Davies has slipped from his place inside golf's top 50 in the world
Rhys Davies' Ryder Cup dream is all but over as the Welshman has withdrawn from this week's Czech Open with fatigue.
The 25-year-old, bidding to star at his home Ryder Cup in Wales in October, can no longer make the Ryder Cup on points.
And a pick from Europe captain Colin Montgomerie looks unlikely as Padraig Harrington, Justin Rose and Luke Donald all require a wild card to play.
"Important though the Ryder Cup is, to me it's not the goal," said Davies. "Winning tournaments is."
Davies, in his first full year on the European Tour, finished just 62nd at the weekend's USPGA Championship at Whistling Straits in the final major of the year.
The Welshman was runner-up to Graeme McDowell, who went on to win the US Open, on the Ryder Cup course at the Celtic Manor in Newport in the Wales Open in June and closed with a record nine-under-par round 62.
The European Tour rookie also won in Morocco in March and is 17th in the race for places.

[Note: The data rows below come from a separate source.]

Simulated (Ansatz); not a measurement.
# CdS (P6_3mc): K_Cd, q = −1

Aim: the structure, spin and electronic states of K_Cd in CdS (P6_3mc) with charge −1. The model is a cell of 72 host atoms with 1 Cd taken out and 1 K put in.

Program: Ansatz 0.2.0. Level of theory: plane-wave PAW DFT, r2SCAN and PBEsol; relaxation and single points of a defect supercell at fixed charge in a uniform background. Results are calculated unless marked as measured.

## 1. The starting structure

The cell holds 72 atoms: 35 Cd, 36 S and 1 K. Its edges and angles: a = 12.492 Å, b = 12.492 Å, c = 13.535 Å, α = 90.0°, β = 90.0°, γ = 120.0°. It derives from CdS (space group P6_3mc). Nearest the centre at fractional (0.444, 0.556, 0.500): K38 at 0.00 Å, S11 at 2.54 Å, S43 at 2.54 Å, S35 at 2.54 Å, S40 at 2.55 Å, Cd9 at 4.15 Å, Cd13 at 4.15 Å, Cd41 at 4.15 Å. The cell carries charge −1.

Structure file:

I said at the start of the week I would listen to my body and my body is telling me to take a rest
There are sufficient points in the last two events for him to climb into the top nine to be an automatic selection but Davies does not feel it right to push himself over the limit.
"I said at the start of the week I would listen to my body and my body is telling me to take a rest," he said.
"It's been a hectic schedule and it's probably catching up with me.
"I played well for 52 holes and was four under, but then I finished in a train wreck."
Davies suffered had a quadruple-bogey eight on the 18th at the end of his third round at the USPGA Championship and then added another 75 in his final round on the banks of Lake Michigan.
The 2003 British Boys champion, acknowledged by Montgomerie and others as one of the best putters in the game, is entered for the race-ending Johnnie Walker Championship at Gleneagles next week, where a win would advance his claims for a pick against some stiff competition.
Three-time major winner Harrington and English pair Rose and Donald boast vast Ryder Cup experience and are all inside the top 25 in the world.
And Davies, whose world ranking is 52, has always remained pragmatic on his chances of making Montgomerie's European team despite the romantic notion of a Welshman playing in Wales' first Ryder Cup.
"I know it's an attention and something that people may expect," Davies said in June.
"But at the start of the year it was so far out of reach that it was never a thought - and it remains that way."